Form: The STIR (socio-technical integration research) project embeds humanities scholars and social scientists within laboratories to probe the possibility and utility of collaborative inquiry to articulate, enhance and stimulate “midstream modulation” of material practices and technology development. Midstream modulation takes place in three iterative stages of inquiry by technical experts engaged in research and innovation: de facto, in which material, social, cultural, ethical and economic aspects interact with human agency and choice; reflexive, in which such aspects are recognized as such by practitioners; and deliberat(iv)e, in which decision making takes them more explicitly into account. STIR enrolls participating lab scientists as collaborators, while embedded humanists frequently contribute to the work of the lab.

Means: STIR has pioneered the 12-week “laboratory engagement study” in which the results of ethnographic participant-observation are fed back into the field of study in real-time. This is done largely through a semi-structured “decision protocol” that asks fundamental, open-ended questions. The frequent and regular use of the protocol facilitates collaborative description of ongoing decision processes, which in turn serves as the basis for collaborative inquiry.
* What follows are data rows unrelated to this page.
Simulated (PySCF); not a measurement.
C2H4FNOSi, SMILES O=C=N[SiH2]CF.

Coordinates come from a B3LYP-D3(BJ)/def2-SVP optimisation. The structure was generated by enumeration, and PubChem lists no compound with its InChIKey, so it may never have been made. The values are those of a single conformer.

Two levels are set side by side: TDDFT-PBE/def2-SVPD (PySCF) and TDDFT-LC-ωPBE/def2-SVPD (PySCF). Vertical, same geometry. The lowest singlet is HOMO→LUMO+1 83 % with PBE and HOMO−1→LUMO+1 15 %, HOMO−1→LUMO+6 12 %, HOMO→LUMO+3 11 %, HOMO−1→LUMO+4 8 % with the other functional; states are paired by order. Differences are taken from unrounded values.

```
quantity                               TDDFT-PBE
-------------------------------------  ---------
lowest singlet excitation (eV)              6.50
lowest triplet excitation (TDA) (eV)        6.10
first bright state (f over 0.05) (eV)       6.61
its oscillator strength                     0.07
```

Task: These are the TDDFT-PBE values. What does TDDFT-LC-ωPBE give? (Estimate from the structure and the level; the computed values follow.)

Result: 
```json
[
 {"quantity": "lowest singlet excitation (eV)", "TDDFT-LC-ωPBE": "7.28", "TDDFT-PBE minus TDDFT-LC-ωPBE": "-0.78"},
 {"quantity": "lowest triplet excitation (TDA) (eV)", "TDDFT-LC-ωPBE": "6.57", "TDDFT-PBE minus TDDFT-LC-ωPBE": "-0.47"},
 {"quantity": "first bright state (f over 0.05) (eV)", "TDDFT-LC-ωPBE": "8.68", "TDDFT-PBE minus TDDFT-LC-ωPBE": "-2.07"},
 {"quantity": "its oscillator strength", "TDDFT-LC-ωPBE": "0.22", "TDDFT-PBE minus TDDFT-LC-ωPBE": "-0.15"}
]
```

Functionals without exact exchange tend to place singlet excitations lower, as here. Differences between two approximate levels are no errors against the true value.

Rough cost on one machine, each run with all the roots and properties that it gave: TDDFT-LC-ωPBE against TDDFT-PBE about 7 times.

Ends: The purpose of conducting this type of engaged research is to inform the design and evaluation of future integrative efforts to ensure that they are effective (and not counter-productive) at informing the shape, direction and outcomes of emerging technologies in socially responsive ways. In the process, the research aims to explore, develop and ideally demonstrate alternative, self-critical, yet productive meaning making practices among (state funded) scientific professionals and technical experts.

Outcomes: STIR studies have been conducted in over two-dozen labs on three continents and have demonstrated that lab researchers can become more reflexively aware of societal aspects of their work, develop more deliberative processes of decision making and, alter their material practices and research directions (Fisher 2007; Fisher et al. 2010; Flipse et al. 2012; Schuurbiers 2011).